4 Group congruences on an E-semigroup

First, we “generalize” some results from orthodox semigroups to E-semigroups (see Theorem VI.1.1 [11]).

Proposition 4.1

Let S be a semigroup. The following conditions are equivalent:

1. (i)

   S is an E-semigroup;

2. (ii)

   ∀a,b∈S [W(b)W(a)⊆W(ab)].

Moreover, the condition (i) implies the following condition:

1. (iii)

   ∀e∈E _S  [W(e)⊆E _S ].

If in addition S is an R-semigroup, then the conditions (i)–(iii) are equivalent.

Proof

The proof is closely similar to the proof of Theorem VI.1.1 [11]. □

Corollary 4.2

Let S be an E-semigroup. Then:

1. (i)

   ∀e∈E _S  [W(e),V(e)⊆E _S ];

2. (ii)

   ∀a∈S,a ^∗∈W(a),e∈E _S  [aea ^∗,a ^∗ ea∈E _S ];

3. (iii)

   ∀a∈S,a ^∗∈W(a),e,f∈E _S  [ea ^∗,a ^∗ e,ea ^∗ f∈W(a)].

Proof

(i). This follows from Proposition 4.1.

(ii). This follows from the proof of Proposition VI.1.4 [11].

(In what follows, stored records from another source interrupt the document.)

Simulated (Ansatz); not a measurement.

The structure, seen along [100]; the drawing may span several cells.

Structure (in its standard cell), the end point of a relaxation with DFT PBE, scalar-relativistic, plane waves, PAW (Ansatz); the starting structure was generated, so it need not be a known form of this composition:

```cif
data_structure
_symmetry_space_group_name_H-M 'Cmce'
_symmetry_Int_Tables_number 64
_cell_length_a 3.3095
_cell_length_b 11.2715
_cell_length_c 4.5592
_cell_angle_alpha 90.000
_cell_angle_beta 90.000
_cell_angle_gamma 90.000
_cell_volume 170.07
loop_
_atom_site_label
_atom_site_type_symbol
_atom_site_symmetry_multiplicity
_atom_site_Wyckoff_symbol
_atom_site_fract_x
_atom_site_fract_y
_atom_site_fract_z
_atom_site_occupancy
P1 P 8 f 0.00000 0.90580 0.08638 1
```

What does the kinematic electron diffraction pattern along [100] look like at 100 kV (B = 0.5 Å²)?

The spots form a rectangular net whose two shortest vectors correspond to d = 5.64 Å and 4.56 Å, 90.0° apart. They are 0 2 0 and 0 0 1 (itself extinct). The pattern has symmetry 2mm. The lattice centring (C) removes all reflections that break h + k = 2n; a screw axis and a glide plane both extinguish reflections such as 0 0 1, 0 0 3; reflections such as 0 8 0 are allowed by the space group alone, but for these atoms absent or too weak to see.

(iii). Let a∈S,a ^∗∈W(a),e,f∈E _S . Since e∈W(e) and f∈W(f), then ea ^∗∈W(e)W(a)⊆W(ae). Hence ea ^∗=ea ^∗ aeea ^∗=(ea ^∗)a(ea ^∗). Therefore ea ^∗∈W(a). Similarly, a ^∗ e∈W(a). Finally, ea ^∗ f∈W(e)W(a)W(f)⊆W(fae) and so ea ^∗ f=ea ^∗ ffaeea ^∗ f=(ea ^∗ f)a(ea ^∗ f). Hence ea ^∗ f∈W(a). □

Proposition 4.3

Let S be an E-inversive E-semigroup. Then

$$\rho_{1, E} = \rho_{2, E} = \rho_{3, E} = \rho_{4, E}. $$

Proof

Let (a,b)∈ρ _2,E and a ^∗∈W(a). Then ae=fb for some e,f∈E. Moreover, a ^∗ f∈W(a) (Corollary 4.2(iii)), so (a ^∗ f)a,a(a ^∗ f)∈E. Further, a ^∗ fb=a ^∗ ae∈E. We have just shown that xa,ax,xb∈E for some x∈S. Thus ρ _2,E ⊂ρ _4,E .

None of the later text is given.